Teamwork - the only way ISPs and rights holders can stamp out piracy
Illegal filesharing is an issue that we - and countless other commentators - have discussed at length on many occasions. While we don't have a definitive answer on how to eradicate the problem, one thing seems clear - if online piracy is to be wiped out, it'll be through a collaborative effort between rights holders and internet service providers (ISPs).
Consequently, it's difficult to see what new Sony Music UK chief executive Nick Gatfield was trying to achieve in an interview with the Guardian this weekend, in which he hit out at ISPs for failing to adequately tackle the practice.
He even went on to state illegal filesharing is being used as a building block for broadband businesses.
According to Mr Gatfield, the best way to stamp out piracy is to stop broadband subscribers from accessing offending websites - just as BT and Sky have done with Newzbin2, albeit only after being forced to do so by court order.
ISPs that argue it is not possible to implement blocks on individual websites were accused by the Sony Music honcho of making "spurious" claims.
Whether or not you agree with Mr Gatfield's sentiment that placing restrictions on piracy sites is the way to prevent people downloading content illegally, we find it hard to understand his confrontational approach to the problem.

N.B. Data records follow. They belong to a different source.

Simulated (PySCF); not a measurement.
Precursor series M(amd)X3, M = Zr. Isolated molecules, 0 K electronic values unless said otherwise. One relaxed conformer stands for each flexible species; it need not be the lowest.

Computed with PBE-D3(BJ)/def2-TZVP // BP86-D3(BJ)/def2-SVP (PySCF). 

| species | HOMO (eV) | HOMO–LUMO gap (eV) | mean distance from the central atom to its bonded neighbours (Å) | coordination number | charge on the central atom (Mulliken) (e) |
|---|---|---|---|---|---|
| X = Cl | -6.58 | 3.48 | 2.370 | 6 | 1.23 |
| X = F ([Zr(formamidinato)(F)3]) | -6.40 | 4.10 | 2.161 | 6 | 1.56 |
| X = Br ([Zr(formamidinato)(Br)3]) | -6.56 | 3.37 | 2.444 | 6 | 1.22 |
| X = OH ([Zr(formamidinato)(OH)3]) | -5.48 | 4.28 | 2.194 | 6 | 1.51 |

Broadband providers aren't in favour of online piracy - the high levels of bandwidth consumed by repeat offenders clog up their networks and potentially damage the experience enjoyed by the rest of their customers.
Sky, one of the country's biggest ISPs, approached the matter far more sensibly in a letter sent to the Department for Culture, Media and Sport earlier this year.
The satellite broadcaster called on the government to encourage rights holders and providers to work together on tackling piracy, which seems to us to be the only way that illegal filesharing will ever be reduced, let alone stopped for good.